Memphis always seems to me to be on the brink of something. Sometimes it's on the brink of something bad, like this insane and cowardly new mob attack trend. Sometimes it's on the brink of something mediocre,like the Cheesecake Factory restaurant chain opening a location here (did that ever happen?) and making front-page news.
And sometimes it's on the brink of something very cool, like the focus now on development in Midtown between Overton Square and Cooper-Young and the possibilities being discussed to finally do something more productive with Mud Island, now that Bass Pro in the Pyramid is expected to draw a lot more people to the west entrance to the city and its surrounding neighborhoods.
And who can dispute the cool factor in Bruno Mars and company recording "Uptown Funk" at Boo Mitchell's Royal Studios, one of the most hallowed spots in the world because, simply, that was the House That Al Green Built. And Ann Peebles and Donald Bryant and Otis Clay and so many others under the tutelage of the great Willie Mitchell. The fact that it is still a working, thriving recording studio is something of which Memphians from all walks of life should be immensely proud.

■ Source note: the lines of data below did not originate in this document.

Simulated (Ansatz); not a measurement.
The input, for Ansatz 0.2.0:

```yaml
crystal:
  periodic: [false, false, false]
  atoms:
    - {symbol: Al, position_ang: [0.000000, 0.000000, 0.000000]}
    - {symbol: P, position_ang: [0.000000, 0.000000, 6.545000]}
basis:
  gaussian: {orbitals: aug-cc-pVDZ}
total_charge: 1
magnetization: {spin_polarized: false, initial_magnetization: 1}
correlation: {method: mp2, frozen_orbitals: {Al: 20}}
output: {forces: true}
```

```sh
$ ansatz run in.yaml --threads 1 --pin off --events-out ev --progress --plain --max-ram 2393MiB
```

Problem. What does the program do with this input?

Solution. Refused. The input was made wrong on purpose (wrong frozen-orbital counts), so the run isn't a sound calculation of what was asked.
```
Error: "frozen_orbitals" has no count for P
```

The other night, I had one of the coolest Memphis moments I've had in a long time. If you've never been to Itta Bena, the sign-less, almost hidden restaurant on the third floor of B.B. King's Blues Club at Beale and Second, you are really, really missing out. It's dark and clubby and has blue-tinted windows, through which the neon lights from Beale Street flood in once the sun goes down. It has a very special feel, great food, and great service. I was having dinner there the other night with someone from out of town (from way up Nawth) who is moving to Memphis pretty soon, and I couldn't have scripted this one any better.
After we finished dinner, we made our way down the secret stairway that leads to the second floor of the club. When I opened the door, there was a singer on stage whose name, I think, was Angela Atkinson. I was appalled that I wasn't familiar with her, because, well, you know how cool I think I am. Anyway, B.B. King's was packed wall-to-wall (and this was a weeknight), and she was busting into a version of "Proud Mary," much more along the line of Ike and Tina Turner's version than the original by Creedence Clearwater Revival, not that there's anything wrong with that version.
So I just stood there trying not to embarrass myself by dancing, and it was a surreal, spontaneous experience that made me think Memphis had passed the point of being on the brink of something cool; it had happened and couldn't have been any cooler. And it couldn't have been more "Memphis."
I got separated from the people I'd been having dinner with and figured they were fine, as two of them were Memphians and they had the out-of-town guest in tow. So I just sauntered down Beale Street alone, smoking cigarettes and watching the Beale Street Flippers and all of the tourists and listening to music being played on outdoor stages and coming out of the windows of bars. All I could think was, Wow, why are there not any residential apartments upstairs from the clubs on Beale Street and how could I possibly get one? Yes, it would be kind of noisy, but that kind of noise would be fine with me. I'm a massive fan of the French Quarter in New Orleans, where people do live upstairs from the bars, restaurants, and clubs, and Beale was giving me that same feeling — at least on that night. No, it's not perfect and I have no clue why some of the clubs play country music, but still, it's a place I would like to live, or at least have an escape pad to shack up in from time to time.
And this weekend, I walked around the corner from my house to Overton Square, where there must be 10 patios that are regularly filled with people, chilling. I walked over there to see the Stax Music Academy's Spring Concert. Yes, I am a little biased about that academy because I work there by day, but I gotta tell you that you could've cut the energy in the air with a knife. Hundreds of people came out to support those talented kids, and, again, it was just a pure Memphis thing.
And speaking of the incomparable Ann Peebles, she was in the audience with her husband, the aforementioned Donald Bryant, and when the students and their music teachers brought Ann up on stage, the crowd went crazy. The "I Can't Stand the Rain" icon had to be feeling all that love for her. And when the students performed one of her songs, she had to be thinking that she made a difference in the world that's not going away any time soon.
I know sometimes I drone on and on about Memphis being the coolest city in the world, and every time anyone says anything to the contrary, I just wonder how they could be so miserable. They need to have dinner at Itta Bena and quit whining.